The soundtrack is what CPH PIX must have had in mind when they coupled Van Wissem with Claudio Simonetti’s Goblin, pioneers of 70s prog-rock horror soundtracks. Stylistically very different, the pair draw a mix of film-buffs and metal fans (for it must be said that for some reason most people can only appreciate Renaissance music in close proximity to chains and black leather), and if Amager Bio is not exactly packed, nor is the crowd thin around the stage.

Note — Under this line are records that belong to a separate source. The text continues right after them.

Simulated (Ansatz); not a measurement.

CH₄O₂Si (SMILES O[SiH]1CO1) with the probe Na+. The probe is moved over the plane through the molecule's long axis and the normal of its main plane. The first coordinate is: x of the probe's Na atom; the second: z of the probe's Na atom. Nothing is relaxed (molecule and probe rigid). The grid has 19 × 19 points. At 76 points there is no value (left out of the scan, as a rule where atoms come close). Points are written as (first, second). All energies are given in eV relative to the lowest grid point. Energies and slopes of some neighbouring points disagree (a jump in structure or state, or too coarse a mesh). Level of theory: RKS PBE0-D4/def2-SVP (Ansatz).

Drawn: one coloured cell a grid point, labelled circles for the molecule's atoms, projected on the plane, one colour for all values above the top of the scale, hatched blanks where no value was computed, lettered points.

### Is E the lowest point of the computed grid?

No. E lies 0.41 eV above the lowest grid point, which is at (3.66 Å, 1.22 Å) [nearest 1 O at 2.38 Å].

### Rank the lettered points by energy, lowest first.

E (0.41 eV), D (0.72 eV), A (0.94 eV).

As Van Wissem sits himself down under cover of darkness and begins to play, I am disappointed to find that his lute (a black mutation of a traditional one, having sprouted countless more strings) is mic-ed up. The venue isn’t huge, and his playing is compelling enough to command utter silence. But as he moves from earlier work to songs from the Jarmusch soundtrack, it is clear that Van Wissem is making good use of those microphones, altering the distance from the instrument in order to create hints of feedback and weird resonances. At one point he circles around the microphone, so that the audience can hear the lute unamplified. All his music is based on repetitions, and at first seems rather ponderous and alienating. Closer inspection (literally and metaphorically) reveals hidden complexities in the pieces, and the differing dynamics can completely alter the mood of a riff.

The transition, from this to the (regrettably) beefed up prog-rock of Goblin, is less than smooth. Claudio Simonetti is the only original member of the band, the other three being members of a Goblin cover band. What they lack in authenticity (beige-metal guitar sounds and bowling shirts all round), Simonetti makes up for in charm. With a wide grin he asks the audience: “Do you like zombies?” The answer naturally being yes, he reveals that by good fortune he happened to have written the soundtrack to George A. Romero’s Dawn of the Dead, and is willing to play it for us now. For the next hour or so the band play along to prejections of clips from horror classics by Romero and Dario Argento, interspersed with jokes about the guitarist’s fly farm (a reference to Phenomena) and some vocoder problems during their rendition of Tenebrae (familiar for having being sampled by Justice in the song “Phantom“).

The highlight of the second part of the evening isthe theme to “Profondo Rosso”, which manages to out-do Mike Oldfield in terms of “Tubular Bells”-style eeriness. It is a song I obsessed about long before I was old enough to actually watch a Dario Argento movie, and it is odd that I had to travel all the way to Copenhagen in order to hear it live for the first time.